It is therefore an object of the invention to provide such apparatus, including a sub for use in connecting the lower end of a hanger body and upper end of the casing string, or other well conducts to be moved longitudinally with respect to one another without relative rotation, which may be so adjusted without the need for pup joints, slip type hangers, or specially constructed hangers of the type above described.

More particularly, it is an object of this invention to provide such apparatus including a sub which is particularly well suited for use in a well bore in that it requires substantially no more radial space than would a direct threaded connection between the ends of the conduits, but which is capable of transmitting substantially the same axial load when, for example, the string is placed in tension.
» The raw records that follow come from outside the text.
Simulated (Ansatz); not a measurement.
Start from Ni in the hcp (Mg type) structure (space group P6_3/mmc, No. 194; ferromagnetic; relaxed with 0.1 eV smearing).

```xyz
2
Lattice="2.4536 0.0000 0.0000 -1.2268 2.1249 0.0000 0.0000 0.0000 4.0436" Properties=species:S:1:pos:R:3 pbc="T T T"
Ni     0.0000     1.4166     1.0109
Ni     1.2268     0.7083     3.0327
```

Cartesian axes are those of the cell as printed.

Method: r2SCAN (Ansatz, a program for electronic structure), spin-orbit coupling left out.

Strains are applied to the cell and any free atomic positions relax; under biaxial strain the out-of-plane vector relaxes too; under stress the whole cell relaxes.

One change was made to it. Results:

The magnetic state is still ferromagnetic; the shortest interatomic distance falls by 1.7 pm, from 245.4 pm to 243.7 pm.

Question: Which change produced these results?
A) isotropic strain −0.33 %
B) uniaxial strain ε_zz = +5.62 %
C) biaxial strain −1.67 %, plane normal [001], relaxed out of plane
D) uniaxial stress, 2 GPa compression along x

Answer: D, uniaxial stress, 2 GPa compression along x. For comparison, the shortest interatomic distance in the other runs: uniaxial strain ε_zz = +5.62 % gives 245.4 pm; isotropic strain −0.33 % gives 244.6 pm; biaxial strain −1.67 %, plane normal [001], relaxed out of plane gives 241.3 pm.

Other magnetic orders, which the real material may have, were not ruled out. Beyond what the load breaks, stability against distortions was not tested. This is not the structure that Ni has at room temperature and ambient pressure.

These and other objects are accomplished, in accordance with the illustrated embodiment of the present invention, by apparatus including a first tubular member connectable to a first conduit, a second tubular member connectable to a second tubular conduit and spaced concentrically of and held against rotation with respect to the first member, and a sleeve disposed within the space and having first and second threads engaged with threads on the first and second members, respectively, the threads on the sleeve being so related to one another that rotation of the sleeve causes the members, and thus the conduits, to be moved longitudinally with respect to one another, and the sleeve having means thereon to which a tool within the sub may be connected for imparting rotation thereto in order to so adjust the sub. More particularly, the sleeve is relatively thin so as to minimize the thickness of the sub, but has threads which remain engaged with longitudinally overlapping threads on the tubular members, during adjustment of the sub, so as to transmit axial loading between the members which is essentially in shear.

In the preferred and illustrated embodiment of the invention, the means to which a tool may be connected is disposed on a portion of the sleeve which extends out of the space and beyond the end of one of the members, thus making it unnecessary to cut openings or windows in one of the members. Also, the means to which the tool may be connected is disposed on a inner surface of the sleeve for engagement by a tool which is removably disposable inside of the sub, thus permitting unobstructed flow through the sub when the tool is removed following adjustment.

Preferably, the threads are of opposite hand and of essentially the same lead, thus enabling the maximum amount of longitudinal adjustment for a given amount of rotation of the sleeve. However, the threads may be of other construction, including the same hand but of different leads, or even different hand as well as different leads.

In an installation for drilling and/or completing an offshore well of the type above described, the conduit to which one of the tubular members is connectable comprises a hanger body having a shoulder adapted to land on a seat in a casing head on the platform at the ocean surface, and the other conduit to which the second tubular member is connected comprises a casing string which is anchored at its lower end to a mudline hanger within a well bore at the ocean floor. Thus, in drilling and/or completing a subsea well with such apparatus, the hanger body is initially disposed within the head with a shoulder thereabout above the seat, and, upon lowering of the tool through the head and hanger body to engage the sleeve, the tool is rotated in order to rotate the sleeve and thus lower the hanger body to land its shoulder on the seat and place the string in tension.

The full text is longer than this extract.